B&T’s favourite marketers to the Millennials, Brian Mitchell PhD and Evan Mitchell (Love & Wine and howandy.net), are back with their latest column. This time around they argue that Millennials might think they’re changing the world but, in reality, there’s more a herd mentality at play…
“Know Thyself” has come a long way from the Temple of the Delphic Oracle in ancient Greece. The Matrix movies emblazoned this existential exhortation over the door of their own wise-cracking Oracle. And Sense8’s trans hacktivist Nomi wears it as a tattoo, an indelible reminder of self-judgement and self-knowledge.
Really knowing thyself, however, presents specific challenges to history’s most paradoxical generation – which is why Gen Y doesn’t always get Gen Y.
The generation who demanded autonomy, independence and self-determination at earlier and earlier ages, lives at home for longer and longer. Half claim “economic infertility” while the other half are having kids much earlier than Gen X did. Idealistic social justice warriors grapple with the image of # slacktivist selfie-obsessed narcissists. And the generation that obsessed over FOMO (fear of missing out) now despairs at FOGO (fear of going out).

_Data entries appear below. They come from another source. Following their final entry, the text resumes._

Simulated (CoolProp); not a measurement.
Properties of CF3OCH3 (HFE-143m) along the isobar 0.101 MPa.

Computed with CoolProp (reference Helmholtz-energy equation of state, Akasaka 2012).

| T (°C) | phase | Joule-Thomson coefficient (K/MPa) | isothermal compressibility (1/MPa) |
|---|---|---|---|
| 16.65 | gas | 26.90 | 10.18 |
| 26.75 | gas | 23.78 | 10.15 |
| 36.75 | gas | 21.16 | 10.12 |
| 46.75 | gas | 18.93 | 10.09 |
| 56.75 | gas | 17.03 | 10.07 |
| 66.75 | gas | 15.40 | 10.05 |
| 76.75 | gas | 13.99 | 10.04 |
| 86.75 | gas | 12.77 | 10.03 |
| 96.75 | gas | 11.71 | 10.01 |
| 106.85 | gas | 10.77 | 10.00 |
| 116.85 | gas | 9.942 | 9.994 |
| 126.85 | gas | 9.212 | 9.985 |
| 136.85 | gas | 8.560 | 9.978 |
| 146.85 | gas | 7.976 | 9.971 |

Generational paradoxes are what make Gen Y so heterogeneous. The heterogeneity of a generation, however, does not equal heterogeneity of individual tastes. So much social media has become an echo chamber, rewarding conformist thinking within social cliques. It’s harder and harder for dissenting opinions and tastes – and the wider perspective that comes with them – to cut through. Voices of difference are crushed before they get to express themselves.
Social media has become a magic mirror in which Millennials see idealised images of themselves and their chosen peers. This becomes self-reinforcing, and therefore more self-constraining. The more time spent on social media, the more compelling the image becomes.
So Gen Y don’t get Gen Y because they’re inclined to see the entire generation as a homogenous macrocosm identical to their peer-circle microcosm.
This is especially so in the case of those Gen Y-ers who stand as both taste-makers and taste-interpreters of their generation – those who work in media and marketing. It’s increasingly remarked on that these gigs are more and more dominated by white hipster males. They see the world through a narrow and specific prism – inner-urban dwelling, bearded with retro-tats, café-culture by day and hole-in-the-wall bespoke-spirits-bars by night… It’s a legit sub-culture, sure. How dangerous, though, to have this singular mindset increasingly influential in defining Gen Y tastes and creating the messages aimed at mass-generational appeal.
No previous generation came of age believing they held the sum of all human knowledge, literally, in the palm of their hand. This generational certainty, however, has eliminated one of the great sources of perspective and enlightenment for earlier generations – happy accident. Compare the limitations of Pandora-listening to old-time radio channel-surfing. Compare discoveries made flipping through LPs in a record store with taste-reliance on the recommendations of like-minded peers. Archaic library card catalogues revealed new books and ideas in ways a Google key-word search won’t. Especially since over time such searches accentuate existing tastes.
We can’t ever, of course, go back to all that. But it’s useful to be mindful as much of what’s been lost as of what’s been gained.
Or maybe not, for Gen Y anyway. They’re happy to indulge themselves in the notion that the world is precisely how they and their friends see it. They don’t ever have to think how limited their individual tastes have become – paradoxically, by the very devices, apps and platforms that should have expanded those tastes beyond belief. They can afford to conclude that their entire generation is exactly as they are in every way.
They have that luxury.
For marketers who need to read this increasingly significant demographic, however – that’s a luxury they don’t have.